Chapter 12 Interpretable Machine Learning

A great advantage of machine learning models such as Random Forests or Neural Networks is that they can capture non-linear relationships and faint but relevant patterns in the dataset. However, this complexity comes with the trade-off that models turn into black-box models that cannot be interpreted easily. Therefore, model interpretation is crucial to demystify the decision-making processes of complex algorithms. In this chapter, we introduce you to a few key techniques to investigate the inner workings of your models.

To give examples for model interpretation, we re-use the Random Forest model that we created in Chapter 11. As a reminder, we predicted GPP from different environmental variables such as temperature, short-wave radiation, vapor pressure deficit, and others.

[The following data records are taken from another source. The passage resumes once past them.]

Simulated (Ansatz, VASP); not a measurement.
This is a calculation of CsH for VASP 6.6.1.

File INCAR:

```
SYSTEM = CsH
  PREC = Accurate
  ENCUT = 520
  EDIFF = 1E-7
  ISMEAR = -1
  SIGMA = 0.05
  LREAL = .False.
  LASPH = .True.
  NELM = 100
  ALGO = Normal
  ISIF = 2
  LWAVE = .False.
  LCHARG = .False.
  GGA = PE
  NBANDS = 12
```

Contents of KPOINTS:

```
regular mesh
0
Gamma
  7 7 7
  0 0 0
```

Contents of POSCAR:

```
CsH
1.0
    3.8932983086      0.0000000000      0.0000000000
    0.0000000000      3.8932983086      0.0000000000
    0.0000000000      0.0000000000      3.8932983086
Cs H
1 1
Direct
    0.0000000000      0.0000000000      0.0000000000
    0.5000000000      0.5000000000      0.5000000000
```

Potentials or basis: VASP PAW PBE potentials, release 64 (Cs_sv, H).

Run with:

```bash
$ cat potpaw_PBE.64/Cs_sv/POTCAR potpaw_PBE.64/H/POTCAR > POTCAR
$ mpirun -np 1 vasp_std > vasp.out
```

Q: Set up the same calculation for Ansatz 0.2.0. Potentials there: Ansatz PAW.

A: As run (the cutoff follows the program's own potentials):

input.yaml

# The Random Forest model requires the following models to be loaded:
require(caret)
require(ranger)

rf_mod <- readRDS("data/tutorials/rf_mod.rds")
rf_mod

## Random Forest 
## 
## 1910 samples
##    8 predictor
## 
## Recipe steps: center, scale 
## Resampling: Cross-Validated (5 fold) 
## Summary of sample sizes: 1528, 1528, 1529, 1527, 1528 
## Resampling results:
## 
##   RMSE      Rsquared   MAE     
##   1.411155  0.7047382  1.070285
## 
## Tuning parameter 'mtry' was held constant at a value of 2
## Tuning
##  parameter 'splitrule' was held constant at a value of variance
## 
## Tuning parameter 'min.node.size' was held constant at a value of 5

Sidenote: There are two types of model interpretation: model-specific and model-agnostic interpretation. Here, we will focus on the latter as they can be applied to most machine learning models.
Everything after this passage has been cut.